Playing the Nazis
September 16, 2019 6 Comments
http://analoggamestudies.org/2019/09/playing-the-nazis-political-implications-in-analog-wargames
In the new number of the Journal of Analog Game Studies, Giame Alonge writes on the history and recurrent appeal of Nazi roles and symbology in board wargaming.
Giame Alonge is a Professor of Film Studies at the University of Turin, and a lifelong wargamer. He wrote a review of the anthology Zones of Control anthology (Harrigan and Kirschenbaum, eds.), and he and I had a correspondence about the blind spots of wargames about modern and contemporary warfare mentioned in “Chess, Go and Vietnam”, the chapter on insurgency games that Volko Ruhnke and I co-wrote for the anthology. I’m pleased to see that our discussion has helped inspire him to write this piece.
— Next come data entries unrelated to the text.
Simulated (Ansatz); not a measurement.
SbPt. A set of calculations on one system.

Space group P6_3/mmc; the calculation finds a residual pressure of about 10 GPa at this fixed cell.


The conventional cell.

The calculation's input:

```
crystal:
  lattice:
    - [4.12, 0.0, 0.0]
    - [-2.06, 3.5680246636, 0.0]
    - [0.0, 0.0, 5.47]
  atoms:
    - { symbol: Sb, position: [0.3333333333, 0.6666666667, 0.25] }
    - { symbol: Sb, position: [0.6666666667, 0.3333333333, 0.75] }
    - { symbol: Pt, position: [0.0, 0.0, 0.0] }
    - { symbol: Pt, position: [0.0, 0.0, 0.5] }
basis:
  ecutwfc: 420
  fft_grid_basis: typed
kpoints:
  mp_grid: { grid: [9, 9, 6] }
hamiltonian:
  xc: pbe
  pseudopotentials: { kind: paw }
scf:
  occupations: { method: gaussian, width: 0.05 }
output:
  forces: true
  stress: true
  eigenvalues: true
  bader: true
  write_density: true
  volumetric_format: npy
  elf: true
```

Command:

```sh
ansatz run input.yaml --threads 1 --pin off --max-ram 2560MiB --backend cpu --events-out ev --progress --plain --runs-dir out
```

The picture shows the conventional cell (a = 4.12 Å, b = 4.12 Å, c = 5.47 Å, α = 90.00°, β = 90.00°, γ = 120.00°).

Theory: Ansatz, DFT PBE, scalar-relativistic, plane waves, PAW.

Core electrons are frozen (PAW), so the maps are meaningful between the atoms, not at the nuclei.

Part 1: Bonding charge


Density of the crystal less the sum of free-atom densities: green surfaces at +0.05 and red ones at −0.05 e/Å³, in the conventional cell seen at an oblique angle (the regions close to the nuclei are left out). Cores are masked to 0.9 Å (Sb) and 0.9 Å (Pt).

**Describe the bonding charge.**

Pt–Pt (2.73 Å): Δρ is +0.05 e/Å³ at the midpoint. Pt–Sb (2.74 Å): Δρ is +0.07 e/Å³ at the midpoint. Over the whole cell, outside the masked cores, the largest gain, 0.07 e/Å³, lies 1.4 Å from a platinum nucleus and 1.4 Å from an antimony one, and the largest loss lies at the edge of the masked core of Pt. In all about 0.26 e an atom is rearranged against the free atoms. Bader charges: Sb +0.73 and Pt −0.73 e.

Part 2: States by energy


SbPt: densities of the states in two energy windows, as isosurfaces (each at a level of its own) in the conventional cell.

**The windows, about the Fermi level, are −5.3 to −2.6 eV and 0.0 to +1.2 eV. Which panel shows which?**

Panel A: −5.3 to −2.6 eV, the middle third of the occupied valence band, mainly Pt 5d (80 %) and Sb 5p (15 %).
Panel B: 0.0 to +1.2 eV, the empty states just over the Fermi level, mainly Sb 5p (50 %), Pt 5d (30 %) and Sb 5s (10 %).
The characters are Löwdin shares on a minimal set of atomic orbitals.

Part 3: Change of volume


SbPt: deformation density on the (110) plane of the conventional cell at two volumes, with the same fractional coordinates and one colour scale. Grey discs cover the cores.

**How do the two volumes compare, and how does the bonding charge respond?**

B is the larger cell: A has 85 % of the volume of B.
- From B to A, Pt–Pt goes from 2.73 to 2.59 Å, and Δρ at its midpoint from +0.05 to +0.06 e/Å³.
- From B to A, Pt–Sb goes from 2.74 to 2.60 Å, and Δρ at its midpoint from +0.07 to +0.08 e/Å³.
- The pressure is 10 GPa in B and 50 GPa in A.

In it he also invokes Susan Sontag’s excellent essay “Fascinating Fascism”, a connection I’ve often thought about but have never seen someone else mention in connection with wargames. Sontag wrote the essay in 1974, when wargaming was still on its way up but still wrestling with its closet-Nazi problem. I rather doubt Sontag would ever have heard about wargaming at the time but if she had, she would regard it as one more example.
As Alonge points out, Sontag said, “for fantasy to have depth, it must have detail”. This certainly underlines what I and others have written about that pointless degree of historical intricacy in OOB research , pointless because it misses the point precisely and entirely… that is, the Benno Effect.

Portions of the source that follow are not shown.